Celluloid vs. Reality
Eight people viewed the independently made film Drawing Down the Moon one recent Monday evening. The ordeal can best be summed up by a college student, who used the film as part of a Sociology class project, when she indicated the portrayal of the main character - a witch - was different than what has otherwise come out of Hollywood, but it was still "painful to watch".
There were some major flaws with this movie. Foremost, the "bad guys" are far too stereotypical. One - played by Walter Koenig of the original Star Trek series - is a "victim of circumstance", in that his father was the original villain, who died and left the family business to his son, who really wants to be a mathematician. The prime henchman is an ignorant, cocaine snorting skinhead with a self-administered tattoo reading "Satin Rules". He does attribute the misspelling to his own stupidity at one point.
Then, there are the corporate bad guys, who add a degree of unnecessarily excessive violence to the film. And the local police of the small town, who are on the payroll of the wannabe mathematician.
But the main plot is also flawed. The witch comes to a small town, staff in hand, and decides to fix things single-handedly. She commits breaking and entering on an abandoned building, only after deciding it would be a perfect place for her homeless shelter going to the landlord and asking permission. At points, it seems she is foisting her beliefs on those who avail themselves of the shelter, by having them join her in the circle for rituals. She even casts a spell on a young girl, without her knowledge or her mother's permission.

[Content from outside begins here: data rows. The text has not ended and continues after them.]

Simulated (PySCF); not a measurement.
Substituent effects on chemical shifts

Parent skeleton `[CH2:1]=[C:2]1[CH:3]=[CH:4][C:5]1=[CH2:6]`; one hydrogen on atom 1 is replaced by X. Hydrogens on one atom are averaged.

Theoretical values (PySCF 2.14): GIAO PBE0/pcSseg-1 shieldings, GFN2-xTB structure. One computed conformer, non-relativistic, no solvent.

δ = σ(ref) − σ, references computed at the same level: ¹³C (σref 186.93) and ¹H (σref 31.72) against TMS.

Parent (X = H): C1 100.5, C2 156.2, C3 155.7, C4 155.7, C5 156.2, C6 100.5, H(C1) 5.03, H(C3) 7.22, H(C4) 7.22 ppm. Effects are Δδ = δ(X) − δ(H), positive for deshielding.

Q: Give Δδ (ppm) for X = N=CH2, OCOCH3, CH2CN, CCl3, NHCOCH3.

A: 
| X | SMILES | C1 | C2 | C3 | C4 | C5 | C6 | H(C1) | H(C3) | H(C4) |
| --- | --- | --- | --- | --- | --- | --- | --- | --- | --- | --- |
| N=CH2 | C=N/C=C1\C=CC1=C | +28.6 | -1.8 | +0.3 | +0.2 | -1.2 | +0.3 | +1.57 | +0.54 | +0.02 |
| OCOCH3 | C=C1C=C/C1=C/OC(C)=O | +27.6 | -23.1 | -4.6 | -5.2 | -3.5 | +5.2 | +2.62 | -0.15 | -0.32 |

In the end, with dead bodies bleeding on the floor and everything in turmoil, the witch departs the small town, leaving those she wanted to help to clean up after her.
While it is not The Craft, Drawing Down the Moon isn't accurate, either. The ethics practiced by the majority of witches is entirely lacking, and there are too many cliches to make the film worth watching.
When will filmmakers understand: a realistic movie about a witch would be boring... But someone should make one, just to prove to curious audiences that Pagans are just as ordinary as they are.